Yesterday I visited the exhibition ‘The State of Things‘ at the BOZAR in Brussels.

I have to say that I was disappointed.  After seeing Manu Riche’s excellent documentary on BOZAR’s Paul Dujardin and the making of the exhibition (De Lange Mars, part of the Hoge Bomen series), perhaps my expectations were too high.

‘The State of Things’ is a large exhibition of disparate Belgian and Chinese artists.  It aims to question the ‘Faustian pact that today unites the artist and the art industry, creation and marketing’ (BOZAR website).  It seeks to demonstrate that art cannot escape the mundaneness of society, but is always society’s ‘reflection and a concentrate of society’.

But doesn’t all contemporary art do that?  There was, for me, no clear link between the works displayed; no clear reason why Belgium was side-by-side with China.  The theme was not strong enough: it remained an eclectic mix, the whole not greater than the sum of the individual parts.

I do not deny the power of some of the individual pieces displayed.  There is a great deal of emotion in many of the works; much political engagement and much anger.  But, with some notable exceptions, no beauty and very little humour.

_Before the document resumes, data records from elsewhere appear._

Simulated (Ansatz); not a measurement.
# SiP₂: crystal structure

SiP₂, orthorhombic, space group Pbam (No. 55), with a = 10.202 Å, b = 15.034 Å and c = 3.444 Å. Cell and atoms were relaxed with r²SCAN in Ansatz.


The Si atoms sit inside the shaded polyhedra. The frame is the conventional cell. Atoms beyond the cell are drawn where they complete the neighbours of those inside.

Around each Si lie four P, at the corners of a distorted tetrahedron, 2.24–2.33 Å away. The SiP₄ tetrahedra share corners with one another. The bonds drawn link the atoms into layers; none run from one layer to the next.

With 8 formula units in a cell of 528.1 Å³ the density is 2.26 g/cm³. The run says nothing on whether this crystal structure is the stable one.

And I have discovered that works that make me feel sick to the stomach do not have (what I presume to be) the desired affect.  By invoking a physical repulsion, any important message (political or otherwise) remains blocked by my nausea and fails to reach either my brain or my soul.

Ironically, the Belgian ‘State of Things’ was encapsulated for me in the cloakroom on my way out.  I inadvertently knocked a young woman’s yellow mitten onto the floor as I retrieved my coat.  I had been speaking to my family in English but apologised to her in Dutch.  She said (in English): ‘I speak French’.  I said (perhaps too flippantly): ‘Oh, I never know what language to use.’  She said: ‘In Brussels most people speak French’.  And then she left, in what I can only presume was a flemophobic flurry, before I had a chance to delve further into her fear and antipathy.  And this, from an apparently educated young woman, interested in culture, within the confines of the conscientiously bilingual BOZAR.  Ah, Belgium.